TDM 30200: Project 5 — 2023

Motivation: In this project we will slowly get familiar with SLURM, the job scheduler installed on Anvil.

Context: This is the first in a series of 3 projects focused on parallel computing using SLURM and Python.

Scope: SLURM, unix, Python

Learning Objectives
  • Use basic SLURM commands to submit jobs, check job status, kill jobs, and more.

Make sure to read about, and use the template found here, and the important information about projects submissions here.


The following questions will use the following dataset(s):

  • /anvil/projects/tdm/data/coco/unlabeled2017/*.jpg


Interested in being a TA? Please apply:

Question 1

This project (and the next) will have different types of deliverables. Each question will result in an entry in a Jupyter notebook, and/or 1 or more additional Python and/or Bash scripts.

To properly save screenshots in your Jupyter notebook, follow the guidelines here. Images that don’t appear in your notebook in Gradescope will not get credit.

When you start your JupyterLab session this week, BEFORE you start your session, please change "Processor cores requested" from 1 to 4. We will use 4 processing cores this week.

Most of the supercomputers here at Purdue, and Anvil, contain one or more frontends. Users can log in and submit jobs to run on one or more backends. To submit a job, users use SLURM.

SLURM is a job scheduler found on about 60% of the top 500 supercomputers.[1] In this project (and the next) we will learn about ways to schedule jobs on SLURM, and learn the tools used.

Let’s get started by using a program called salloc. A brief explanation is that salloc gets some resources (think memory and cpus), and runs the commands specified by the user. If the user doesn’t specify any commands, it will open the user’s default shell (bash, zsh, fish, etc.) in the allocated resource.

Open a terminal and give it a try.

salloc -A cis220051 -p shared -n 3 -c 1 -t 00:05:00 --mem-per-cpu=1918

After some output, you should notice that your shell changed. Type hostname followed by enter to see that your host has changed from to You are in a different system! Very cool!

To find out what the other options are read

  • The -A cis220051 option could have also been written --account=cis220051. This indicates which account to use when allocating the resources (memory and cpus). You can also think of this as a "queue" or "the datamine queue". Jobs submitted using this option will use the resources we pay for. Only users with permissions can submit to our queue.

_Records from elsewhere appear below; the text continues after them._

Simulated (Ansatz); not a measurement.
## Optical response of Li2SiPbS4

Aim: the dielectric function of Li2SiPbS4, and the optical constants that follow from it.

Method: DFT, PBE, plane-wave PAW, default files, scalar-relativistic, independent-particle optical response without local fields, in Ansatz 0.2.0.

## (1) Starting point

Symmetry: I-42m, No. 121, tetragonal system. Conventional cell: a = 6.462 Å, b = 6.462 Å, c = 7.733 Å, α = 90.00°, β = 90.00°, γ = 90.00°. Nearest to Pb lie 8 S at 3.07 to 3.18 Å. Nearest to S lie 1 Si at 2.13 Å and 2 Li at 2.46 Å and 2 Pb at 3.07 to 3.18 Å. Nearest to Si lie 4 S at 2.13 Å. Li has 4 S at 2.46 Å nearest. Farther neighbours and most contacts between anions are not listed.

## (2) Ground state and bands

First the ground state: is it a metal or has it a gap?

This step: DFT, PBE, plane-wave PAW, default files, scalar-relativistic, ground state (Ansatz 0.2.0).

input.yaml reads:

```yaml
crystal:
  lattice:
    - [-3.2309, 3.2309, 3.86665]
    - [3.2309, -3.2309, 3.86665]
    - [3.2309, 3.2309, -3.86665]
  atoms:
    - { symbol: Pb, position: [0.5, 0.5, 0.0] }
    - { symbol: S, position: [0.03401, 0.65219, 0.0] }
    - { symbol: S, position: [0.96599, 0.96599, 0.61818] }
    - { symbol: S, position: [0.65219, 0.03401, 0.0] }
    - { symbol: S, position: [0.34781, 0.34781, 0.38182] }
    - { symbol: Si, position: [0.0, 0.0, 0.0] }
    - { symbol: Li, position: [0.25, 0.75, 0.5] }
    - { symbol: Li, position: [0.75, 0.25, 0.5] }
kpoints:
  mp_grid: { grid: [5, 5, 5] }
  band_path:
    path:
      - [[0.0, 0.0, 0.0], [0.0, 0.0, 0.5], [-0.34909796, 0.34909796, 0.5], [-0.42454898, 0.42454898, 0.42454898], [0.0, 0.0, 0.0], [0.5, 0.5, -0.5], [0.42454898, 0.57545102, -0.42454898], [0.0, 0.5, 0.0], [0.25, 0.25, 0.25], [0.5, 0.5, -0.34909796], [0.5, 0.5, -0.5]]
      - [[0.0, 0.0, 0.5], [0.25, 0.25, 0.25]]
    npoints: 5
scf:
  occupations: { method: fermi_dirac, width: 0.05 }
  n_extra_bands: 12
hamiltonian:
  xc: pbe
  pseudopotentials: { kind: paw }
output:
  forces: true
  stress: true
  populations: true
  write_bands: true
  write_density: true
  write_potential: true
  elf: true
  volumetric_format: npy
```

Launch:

  • The -n 3 option could have also been written --ntasks=3. This indicates how many tasks we may need for the job.

  • The -c 1 option could have also been written --cpus-per-task=1. This indicates the number of cores per task.

  • The -t 00:05:00 option could have also been written --time=00:05:00. This indicates how long the job may run for. If the time exceeds the time limit, the job is killed.

  • The --mem-per-cpu=1918 option indicates how much memory (in MB) we may need for each cpu in the job.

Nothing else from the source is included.